On the occasion of the NBCC’s 35th anniversary, board member Linda Wolfe remembers the first NBCC awards ceremony, in 1976. A video of her remarks, delivered at the 35th anniversary celebration at WNYC’s Jerome L. Greene Performance Space on September 12, appears below.
I was invited to attend the first awards ceremony of the NBCC in 1976 – the ceremony would be celebrating a handful of book critics’ choices of four works they considered the best published in the year 1975. At the time I was a Contributing Editor of New York magazine, writing about everything from soups to sociopathic nuts, from murder and madness to high literary-jinks. So I guess the nascent NBCC was hoping for some kind of coverage – though I wasn’t altogether sure in what category the group the group would fit.

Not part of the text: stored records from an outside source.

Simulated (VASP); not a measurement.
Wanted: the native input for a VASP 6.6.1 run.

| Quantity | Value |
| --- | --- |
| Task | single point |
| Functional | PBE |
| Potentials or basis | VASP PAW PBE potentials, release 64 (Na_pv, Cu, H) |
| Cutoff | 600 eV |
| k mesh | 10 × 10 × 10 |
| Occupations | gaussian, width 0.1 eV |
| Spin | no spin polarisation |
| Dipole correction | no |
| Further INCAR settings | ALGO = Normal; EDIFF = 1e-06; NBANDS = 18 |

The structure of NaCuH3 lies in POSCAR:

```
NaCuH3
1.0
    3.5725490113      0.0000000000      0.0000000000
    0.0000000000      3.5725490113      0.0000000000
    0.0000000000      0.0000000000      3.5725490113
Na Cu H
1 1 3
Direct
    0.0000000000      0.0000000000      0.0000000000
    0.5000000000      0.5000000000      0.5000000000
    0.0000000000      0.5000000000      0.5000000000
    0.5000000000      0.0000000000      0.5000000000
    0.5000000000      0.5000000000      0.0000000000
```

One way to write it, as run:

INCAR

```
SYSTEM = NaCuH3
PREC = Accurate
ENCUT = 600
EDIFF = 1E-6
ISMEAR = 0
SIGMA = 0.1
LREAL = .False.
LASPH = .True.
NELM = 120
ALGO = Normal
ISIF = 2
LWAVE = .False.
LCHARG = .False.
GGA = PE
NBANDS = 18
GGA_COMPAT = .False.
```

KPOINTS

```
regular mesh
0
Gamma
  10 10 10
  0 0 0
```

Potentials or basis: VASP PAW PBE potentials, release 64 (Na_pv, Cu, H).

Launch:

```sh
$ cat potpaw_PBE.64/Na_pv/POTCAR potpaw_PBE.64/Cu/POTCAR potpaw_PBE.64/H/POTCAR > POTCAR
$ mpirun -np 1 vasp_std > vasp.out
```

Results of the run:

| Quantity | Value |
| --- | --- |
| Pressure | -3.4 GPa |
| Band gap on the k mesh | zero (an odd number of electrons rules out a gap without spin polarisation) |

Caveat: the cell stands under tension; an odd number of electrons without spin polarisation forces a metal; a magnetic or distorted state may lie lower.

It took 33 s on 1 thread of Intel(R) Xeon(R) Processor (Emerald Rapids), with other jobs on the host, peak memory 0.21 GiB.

That first ceremony was incredibly affecting. The winning authors – R.W. B Lewis , Paul Fussell, Ed Doctorow and John Ashbery – had been told in advance they were to be honored, and each had prepared a knockout of a speech. They spoke stirringly about literary responsibility, about the subtle tango between critic and creator, about the art and craft of writing. A woman sitting alongside me, a literary agent planning to move to Seattle, whispered, “I’m going to come to this ceremony every year, even if I have to pay my own airfare!”
And she did. Or at least she did until the board decided the suspense that would be generated by announcing the winners at and not before the ceremony would benefit the NBCC more than those well-crafted acceptance speeches. Alas, those fell by the wayside. But at that first ceremony, I found the winners’ speeches so moving that I joined the NBCC right afterward, and I’ve remained a member for 33 years.
The youthful organization sowed some wild oats in those early days. There were scandals! I unearthed a few of them in the mid nineteen-nineties when I became board secretary and decided that as part of my duties I ought to familiarize myself with the NBCC’s early history by looking at some of the organization’s old documents stored at the Beinecke Library at Yale. Uh-Oh. Lines had been blacked out, facts hidden, communications censored – all very secret service. But among what could still be read were hints of mischief, miscreance, misdemeanor: a board member accused of misappropriating money; further use of an august site for our annual awards ceremony denied because a prominent participant got wasted and threw up on the marble stairs. Then there was the time Something Happened at the Claremont Hotel in Berkeley (I never did quite decipher all the details, but there are old-timers among us who might be prevailed upon to drop their long held silence.) And of course in those days board meetings commenced, continued and terminated not with today’s ascetic offerings of bottled water, soda and coffee but with booze – plenty of it.
These things are fun to contemplate. But they shouldn’t distract from the NBCC’s accomplishments, not the least of which is the way it has served readers year after year by identifying the best literary works of our time. When I look back at the winners of the NBCC awards over these past two-and-a-half decades, I am always amazed at how so many of the books chosen by the board and membership have turned out to be the classics of today.
Tonight two of those winners [John Ashbery and E.L. Doctorow] from that very first awards ceremony are with us. And I can’t tell you how eager I am to hear them speak to us once again. Will they be as stirring? Or was it just because I was young?